The incident happened at about 11.15am on Friday as the aid workers drove in two vehicles. A senior official from NRC had visited the camp then.

Witnesses told police the attackers were armed with pistols and they shot one of the drivers in the head killing him instantly before injuring the second one which forced the other occupants of the Landcruisers to surrender.

They then took control of the vehicles before they abandoned one and drove off with the other one with police in hot pursuit.

But the second car was found abandoned several kilometers away from the camp with the kidnapped missing.

Aid workers are usually given police escorts in the camps but the NRC group prefers operating without one.

 

 

 

 

The kidnapping is the latest in a series of attacks in the giant Dadaab camp, where gunmen last October seized two Spaniards working for Medecins sans Frontieres (Doctors Without Borders), Montserrat Serra and Blanca Thiebaut.

They are still being held hostage in Somalia.

The kidnapping of the Spaniards was one of the incidents that spurred Kenya to send troops and tanks into Somalia to fight the Al-Qaeda-linked Shebab insurgents Nairobi blames for abductions as well as for cross-border raids.
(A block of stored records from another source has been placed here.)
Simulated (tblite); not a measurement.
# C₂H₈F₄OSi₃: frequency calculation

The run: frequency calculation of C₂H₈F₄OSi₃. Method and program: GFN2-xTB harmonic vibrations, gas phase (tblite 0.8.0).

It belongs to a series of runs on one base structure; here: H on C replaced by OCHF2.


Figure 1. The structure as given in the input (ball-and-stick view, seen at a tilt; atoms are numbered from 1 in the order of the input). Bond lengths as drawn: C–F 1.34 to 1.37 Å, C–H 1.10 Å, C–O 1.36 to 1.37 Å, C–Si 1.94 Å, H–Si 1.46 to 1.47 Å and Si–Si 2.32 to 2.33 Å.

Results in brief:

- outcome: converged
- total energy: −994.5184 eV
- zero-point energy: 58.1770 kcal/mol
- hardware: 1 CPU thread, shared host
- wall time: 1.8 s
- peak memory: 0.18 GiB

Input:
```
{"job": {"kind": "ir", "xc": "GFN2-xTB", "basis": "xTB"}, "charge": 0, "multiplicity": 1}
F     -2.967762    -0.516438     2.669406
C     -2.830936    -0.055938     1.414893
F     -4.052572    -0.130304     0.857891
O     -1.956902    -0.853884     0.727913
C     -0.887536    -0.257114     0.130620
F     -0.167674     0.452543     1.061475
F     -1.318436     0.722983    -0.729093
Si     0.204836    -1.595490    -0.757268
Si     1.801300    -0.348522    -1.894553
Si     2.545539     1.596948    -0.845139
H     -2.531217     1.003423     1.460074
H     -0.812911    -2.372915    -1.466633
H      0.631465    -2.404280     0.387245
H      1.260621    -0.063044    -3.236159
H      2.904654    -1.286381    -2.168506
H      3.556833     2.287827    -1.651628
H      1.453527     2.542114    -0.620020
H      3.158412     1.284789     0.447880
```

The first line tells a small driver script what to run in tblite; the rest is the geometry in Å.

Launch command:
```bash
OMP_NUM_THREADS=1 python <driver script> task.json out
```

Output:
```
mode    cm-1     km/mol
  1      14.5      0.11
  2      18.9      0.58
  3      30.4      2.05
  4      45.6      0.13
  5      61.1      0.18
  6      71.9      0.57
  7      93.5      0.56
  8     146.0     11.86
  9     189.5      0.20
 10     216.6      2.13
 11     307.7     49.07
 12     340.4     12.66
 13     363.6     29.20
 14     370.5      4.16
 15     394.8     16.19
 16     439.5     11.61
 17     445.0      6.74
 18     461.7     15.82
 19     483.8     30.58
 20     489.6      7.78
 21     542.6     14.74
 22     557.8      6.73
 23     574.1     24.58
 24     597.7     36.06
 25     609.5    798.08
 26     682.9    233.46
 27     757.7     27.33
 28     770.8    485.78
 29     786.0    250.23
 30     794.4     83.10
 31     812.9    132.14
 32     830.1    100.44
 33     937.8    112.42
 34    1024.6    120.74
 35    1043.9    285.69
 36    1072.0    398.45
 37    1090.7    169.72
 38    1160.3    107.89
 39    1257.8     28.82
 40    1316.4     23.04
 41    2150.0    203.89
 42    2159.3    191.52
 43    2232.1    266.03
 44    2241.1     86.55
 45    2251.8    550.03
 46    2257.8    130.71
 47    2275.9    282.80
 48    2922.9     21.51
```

The Dadaab complex is the world's largest camp with more than 465,000 inhabitants at the end of May, constituting Kenya's third-biggest town.

Ashabaa still control large parts of southern Somalia, despite recent losses to African Union troops, government forces and Ethiopian soldiers, who have wrested several key bases from the insurgents.

Kenya, which invaded southern Somalia in October before joining the AU force, has a heavy troop presence some 120 kilometres (75 miles) into Somalia from their frontier.